New ‘Sports Illustrated’ cover highlights protest in sports without acknowledging Colin Kaepernick

Impact

President Donald Trump managed to insert himself into the professional sports world not once, but twice over the weekend. His verbal attacks on both professional football players who kneel for the National Anthem, as well as basketball star Steph Curry, who said he didn’t want to visit the White House after winning the NBA title (a tradition for most championship teams in the major American sports leagues), generated headlines in both political and sports media outlets.

But the venerable sports magazine Sports Illustrated is now taking heat for its latest cover that references the powerful show of solidarity among athletes against Trump, but fails to acknowledge the most visible athlete at the center of the sporting world’s resistance: Colin Kaepernick.

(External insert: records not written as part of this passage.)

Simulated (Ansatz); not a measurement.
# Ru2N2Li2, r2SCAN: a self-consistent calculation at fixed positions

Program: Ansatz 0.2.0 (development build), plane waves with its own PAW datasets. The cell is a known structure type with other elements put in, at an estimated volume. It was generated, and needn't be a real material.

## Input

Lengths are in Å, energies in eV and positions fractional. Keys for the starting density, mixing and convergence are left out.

The cover photoshopped players from the professional sports world, including people from NFL, the NBA, the WNBA and the MLB, as well as the owner of the Jacksonville Jaguars and the head coach of the Golden State Warriors, whose team was brought into the fray after Curry’s comments (Curry is is also featured on the cover).

But also included on the cover, to the right of Curry, is Roger Goodell, the controversial commissioner of the NFL.

Goodell’s inclusion on the cover been met with anger and disappointment by fans. According to the magazine’s critics, Goodell has been one of the figures most instrumental in keeping Kaepernick — whose decision to take a knee as a way to protest police brutality has been met with outrage by conservatives — unemployed now that he is a free agent.

Sports Illustrated did not respond to requests for comment about the decision to include Goodell on the front page and exclude Kaepernick.

Kaepernick’s exclusion from the cover also felt like a punch to the gut for the people who support Kaepernick’s actions, and feel that the NFL — and, now, Sports Illustrated — have moved to strip the take-a-knee protests of their original meaning and morph them into a more generic signal of “unity” among players, coaches and management.

Deadspin’s Tom Ley wrote:

The worst irony here may be the way the NFL’s new marketing initiative not only appropriates the protests, but perverts their meaning. Kaepernick’s protest and the ones that followed were divisive, and were meant to be: That was the point, to ask people to choose sides, and to direct their attention to what’s going on in the real world beyond sports. Goodell and the owners, in asking everyone to come together around the cause of the NFL itself, have done what they always do, and made what they’ve touched cheaper and smaller.

Recently, Baltimore Ravens owner Steve Bisciotti reportedly objected to head coach John Harbaugh’s interest in hiring Kaepernick over concerns about Kaepernick’s political views causing public backlash.

“It’s obvious Kaepernick is being frozen out for his political opinions, but it’s less apparent how extraordinary it is that a player like him can’t find a team,” 538 wrote last month when explaining how “unheard of” it is that Kaepernick is not playing in the league despite his skill as a player.

Several other professional athletes have joined Kaepernick in his silent protest against police brutality — many of them started taking a knee before it was coopted as a symbol of unity among the league.